KANSAS CITY, MO.-
A spectacular example of ancient Roman sculpture will be on view at The Nelson-Atkins Museum of Art
in Kansas City from June 22 through Sept. 29 in Kirkwood Hall. The Fauno rosso, a red marble sculpture of a satyr (also called faun), was given to the Capitoline Museums in 1746 by Pope Benedict XIV. It was commissioned by Hadrian, the great emperor of Rome and it was most likely sculpted by Aristeas and Papias of Aphrodisias in modern-day Turkey. The Capitoline is now lending the sculpture to the Nelson-Atkins.
The loan marks the beginning of a long-term relationship between the Nelson-Atkins and the Capitoline Museums, a group of art and archeological museums in Piazza del Campidoglio, on top of Capitoline Hill in Rome, Italy.

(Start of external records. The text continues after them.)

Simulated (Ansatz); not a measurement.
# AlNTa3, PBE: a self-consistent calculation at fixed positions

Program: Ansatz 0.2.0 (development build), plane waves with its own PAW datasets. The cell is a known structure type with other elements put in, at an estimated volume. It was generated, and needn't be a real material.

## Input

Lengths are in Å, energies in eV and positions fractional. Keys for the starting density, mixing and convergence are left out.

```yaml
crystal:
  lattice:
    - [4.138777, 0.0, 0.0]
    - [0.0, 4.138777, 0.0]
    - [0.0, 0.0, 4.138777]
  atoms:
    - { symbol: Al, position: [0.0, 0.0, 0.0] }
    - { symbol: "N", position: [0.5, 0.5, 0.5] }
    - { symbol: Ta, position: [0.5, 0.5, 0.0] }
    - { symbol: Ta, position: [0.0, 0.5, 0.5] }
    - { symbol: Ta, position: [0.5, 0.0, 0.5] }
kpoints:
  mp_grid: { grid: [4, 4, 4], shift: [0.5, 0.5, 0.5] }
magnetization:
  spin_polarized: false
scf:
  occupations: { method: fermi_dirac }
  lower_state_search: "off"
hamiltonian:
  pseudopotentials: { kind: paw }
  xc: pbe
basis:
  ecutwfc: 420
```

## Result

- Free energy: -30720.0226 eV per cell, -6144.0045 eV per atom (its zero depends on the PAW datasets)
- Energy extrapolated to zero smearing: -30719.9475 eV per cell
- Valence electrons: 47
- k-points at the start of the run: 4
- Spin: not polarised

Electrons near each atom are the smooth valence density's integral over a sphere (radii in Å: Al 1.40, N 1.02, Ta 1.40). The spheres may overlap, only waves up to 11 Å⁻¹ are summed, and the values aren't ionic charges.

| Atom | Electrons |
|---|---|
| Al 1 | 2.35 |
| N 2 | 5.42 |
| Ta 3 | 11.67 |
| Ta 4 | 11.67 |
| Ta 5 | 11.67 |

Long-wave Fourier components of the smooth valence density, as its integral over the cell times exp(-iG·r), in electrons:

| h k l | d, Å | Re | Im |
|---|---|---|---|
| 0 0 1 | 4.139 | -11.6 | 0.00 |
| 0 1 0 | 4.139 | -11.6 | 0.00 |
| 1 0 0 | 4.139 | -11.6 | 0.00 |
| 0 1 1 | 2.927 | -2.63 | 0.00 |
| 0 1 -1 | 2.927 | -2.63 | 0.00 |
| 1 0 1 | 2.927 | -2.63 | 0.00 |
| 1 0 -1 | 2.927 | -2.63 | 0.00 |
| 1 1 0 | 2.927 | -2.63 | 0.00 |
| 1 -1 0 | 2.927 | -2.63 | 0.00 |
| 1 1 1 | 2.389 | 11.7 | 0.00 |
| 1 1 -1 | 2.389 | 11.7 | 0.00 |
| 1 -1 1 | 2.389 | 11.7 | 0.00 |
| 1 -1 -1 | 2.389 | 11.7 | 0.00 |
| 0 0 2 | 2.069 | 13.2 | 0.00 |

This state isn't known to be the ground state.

We are delighted to have this arresting masterpiece as it crosses the Atlantic for the first time, said Julián Zugazagoitia, CEO and Director of the Nelson-Atkins. The grandeur and the majesty of Kirkwood Hall is the perfect backdrop to appreciate and enjoy this work. It is an appropriate space that will transport us to the city of Rome, with whom we are launching this partnership and the start of a great relationship.
The Fauno rosso loan is part of a broad program of exchanges and cultural events between Rome and the United States that was launched in Washington, D.C. in 2011 called The Dream of Rome. The program finds nowadays new support in Enel Green Power, the Italian company devoted to worldwide development of energy generation from renewables, which entered in a partnership with the Capitoline Museums, along with the Knights of Columbus. Through The Dream of Rome, some of Romes magnificent masterpieces will be on display in prestigious museums in the U.S. in cities such as Washington, D.C., San Francisco, New York, Los Angeles and Boston.
Claudio Parisi Presicce, Director of Capitoline Museums, commented: We are thrilled and honored of the long-term relationship we are building with the Nelson-Atkins Museum of Art, based on the awareness of the strong and ancient link between the American and the Italian people. Our relationship is just beginning and it appears to be extremely valuable as it will be a harbinger of joint activities and reciprocal cultural exchanges.
The Fauno rosso raises a cluster of grapes in his right hand; he holds in his left a cudgel used by shepherds. A fawn skin tied at his right shoulder covers part of his chest and supports two pomegranates and a bunch of grapes. To his left a goat looks up at him and rests one leg on a wicker basket. To the satyrs right is a supporting tree stump with shepherds pipes hanging from it.
The Fauno rosso seems to have stopped midway in his stride as he excitedly turns his head up to the raised bunch of grapes. His mouth is slightly opened in delight and his hair is unkempt, a reflection of his wild nature. His left leg is extended and the foot turns to his left; his straight right leg supports most of his weight and so his right hip juts out suggestively.
What a great privilege to have a work commissioned by one of the most powerful and most learned rulers in ancient history, the Emperor Hadrian, said Robert Cohon, curator, Art of the Ancient World at the Nelson-Atkins. This magnificent work was made for his personal pleasure and installed in his villa in Tivoli. Just as we see the sculpture today, Hadrian and members of his court would have seen it then. With this exhibition at the Nelson-Atkins, we cross enormous gaps of time and can enter into Hadrians world.
Fauno rosso is sculpted out of red marble rather than the commonly used white marble. This suggests that the satyr has drunk so much wine that he is as red as the grapes he has consumed.